Thursday, January 31, 2008

From E-rate to providing computer classes for Haitian schools.

The telecommunications act of 1996 included a bold plan to increase the use of computers and information technology in U.S. schools and make sure that every school in America had internet access. One of the programs this legislation started is commonly called the E-rate. The purpose of the E-rate program is to provide funding to every school that applies so that they can improve their connection to the internet and keep their information technology current. From the start of the E-rate program until I moved to Haiti, I worked off and on as an E-rate consultant working with teachers and staff to make sure every student at their schools would learn how to use the internet and also have high-speed internet access.

So it was natural that when I returned to Haiti last year with 10 donated laptops from Drexel University and over 30 desk top computers from Philadelphia Biblical University and Bucks County Community College that I would seek to help Haitian schools offer their students computer courses and an introduction to the internet.

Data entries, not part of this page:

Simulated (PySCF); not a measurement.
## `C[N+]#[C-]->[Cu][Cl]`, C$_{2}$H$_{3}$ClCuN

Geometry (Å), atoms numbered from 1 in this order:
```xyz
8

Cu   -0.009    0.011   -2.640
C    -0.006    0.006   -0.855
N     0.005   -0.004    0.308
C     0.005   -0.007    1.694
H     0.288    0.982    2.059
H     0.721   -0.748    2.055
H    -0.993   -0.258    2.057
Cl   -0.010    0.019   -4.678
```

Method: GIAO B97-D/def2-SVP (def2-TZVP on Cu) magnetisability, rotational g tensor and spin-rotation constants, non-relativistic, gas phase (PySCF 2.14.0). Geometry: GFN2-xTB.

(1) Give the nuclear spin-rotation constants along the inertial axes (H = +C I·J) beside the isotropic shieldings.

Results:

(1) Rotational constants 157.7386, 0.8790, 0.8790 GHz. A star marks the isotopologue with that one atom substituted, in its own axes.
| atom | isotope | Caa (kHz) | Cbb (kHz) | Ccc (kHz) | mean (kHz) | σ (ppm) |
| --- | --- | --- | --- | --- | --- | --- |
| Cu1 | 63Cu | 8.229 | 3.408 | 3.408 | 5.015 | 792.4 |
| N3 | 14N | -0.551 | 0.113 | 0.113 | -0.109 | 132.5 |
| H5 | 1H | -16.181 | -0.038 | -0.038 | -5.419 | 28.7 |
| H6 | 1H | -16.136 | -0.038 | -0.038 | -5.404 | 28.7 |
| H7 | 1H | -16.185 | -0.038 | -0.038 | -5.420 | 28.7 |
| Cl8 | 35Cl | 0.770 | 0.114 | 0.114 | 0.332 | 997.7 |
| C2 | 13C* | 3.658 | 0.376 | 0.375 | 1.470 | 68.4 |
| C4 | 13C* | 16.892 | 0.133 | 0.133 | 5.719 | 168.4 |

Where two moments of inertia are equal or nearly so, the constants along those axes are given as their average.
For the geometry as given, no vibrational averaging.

In the past year and a half I have provided desk top computers to 3 Christian schools and also have opened a small cybercafé. The cybercafé provides an opportunity to help introduce Haitian students to the internet, and also as a source of income in Haiti for Ambassadors in Sport – Haiti.

While visiting the schools near the cybercafé to tell them about our grand opening and invite students to come and visit us, I found out that of the 9 schools in our area, only 2 had any computers at all. The other 7 had no computers and no way of introducing information technology to their students.

So in conjunction with a Haitian friend who has lots of education and experience in teaching computers, we put together a program where we will bring our laptops to these schools and introduce students to computers, the internet, word processing and spreadsheets. In an effort to keep the price affordable for students so that as many as possible can benefit from the training, we figured out a way to offer “volume pricing” where the more students sign up, the lower the price will be.

Today we visited this school to try and encourage more students to take advantage of this course. As we talked to these well-behaved students in their uniforms, beads of sweat formed on our temples. Not because we were nervous, but because these high school students were crowded into a room with half-height walls 30-40 in a class sitting on wooden benches while all the other classes were going on around us so we had to yell to be heard. There was no air-conditioning, no carpet to absorb the echo of all the teachers yelling to be heard, and no comfortable chairs for the students to sit on – only hard wooden benches. There were not even any fans because the school only has enough electricity to power a single light bulb in each room. The only teaching “technology” in these rooms were a blackboard and chalk. Yet these students listened to us and asked some very good questions. Only about ¼ of each class had ever touched a computer, and some of them were about to graduate!

Please pray for this initiative which we plan to start in March after Haitian state exams are done.